However, that’s not all you need to know. ETS (the organization which develops and administers the GRE) has specific rules on what scratch paper you can use and how you can use it. Breaking one of these rules can result in you being dismissed from the testing center and your scores thrown out.

Additionally, there are specific ways to use GRE scratch paper that can help you answer questions more quickly and raise your score on each section of the exam. Keep reading to learn all about scratch paper on the GRE, what to do, and what not to do.

 

Can You Use Scratch Paper on the GRE?

Yes, you are allowed to have scratch paper when you take the GRE, and you’re even encouraged to use it. You won’t be able to bring your own scratch paper, but you’ll be given paper and a pencil by the test administrator right before you walk into the testing room to begin your exam.

Before you can go into the testing room you’ll, among other things, need to store your valuables and show that your pockets are empty to ensure you’re not bringing any prohibited materials (such as your own scratch paper) into the testing room. During the exam, you’ll be able to write whatever you want on the scratch paper and use it any way you wish. You can’t take the GRE scratch paper with you when you leave the room during breaks, however.

You’ll likely be given more than enough GRE scrap paper but, if at any time during the exam you run out, raise your hand and the test administrator will give you additional paper. There’s no set rule for how much paper you’ll be given; it varies by testing center. However, you’ll likely be given three to six sheets, which may be bound together in a booklet or loose pages.

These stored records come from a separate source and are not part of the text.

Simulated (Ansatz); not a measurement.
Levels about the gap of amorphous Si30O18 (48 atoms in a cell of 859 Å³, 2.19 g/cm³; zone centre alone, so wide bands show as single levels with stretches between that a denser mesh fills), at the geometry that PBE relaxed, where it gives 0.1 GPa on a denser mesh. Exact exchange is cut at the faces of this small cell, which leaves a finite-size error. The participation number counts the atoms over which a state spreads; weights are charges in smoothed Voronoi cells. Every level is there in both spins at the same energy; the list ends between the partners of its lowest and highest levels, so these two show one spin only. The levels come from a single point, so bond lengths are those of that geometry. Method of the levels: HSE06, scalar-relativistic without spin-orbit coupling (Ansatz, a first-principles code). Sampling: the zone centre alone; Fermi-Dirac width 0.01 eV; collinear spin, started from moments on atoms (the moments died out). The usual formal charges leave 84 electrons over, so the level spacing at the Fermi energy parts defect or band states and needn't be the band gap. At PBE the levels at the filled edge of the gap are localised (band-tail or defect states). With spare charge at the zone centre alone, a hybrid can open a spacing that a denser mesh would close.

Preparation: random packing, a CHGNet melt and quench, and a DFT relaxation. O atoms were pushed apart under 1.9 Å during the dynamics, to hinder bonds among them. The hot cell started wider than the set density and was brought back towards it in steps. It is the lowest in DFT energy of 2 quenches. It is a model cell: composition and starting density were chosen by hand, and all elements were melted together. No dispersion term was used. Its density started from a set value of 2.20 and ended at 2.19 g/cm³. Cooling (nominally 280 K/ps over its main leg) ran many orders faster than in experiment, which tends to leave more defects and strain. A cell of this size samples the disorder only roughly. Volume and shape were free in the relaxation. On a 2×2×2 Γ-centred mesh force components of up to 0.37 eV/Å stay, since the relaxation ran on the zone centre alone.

After you complete the test, you can’t take any of your GRE scratch paper with you; you’ll have to return it to the test administrator who will dispose of it. You’ll receive your unofficial Verbal Reasoning and Quantitative Reasoning scores immediately after you complete the exam, and if you want to write those scores down so you can remember them, you can ask the test administrator for a Post-it note or new piece of paper as you leave the testing room.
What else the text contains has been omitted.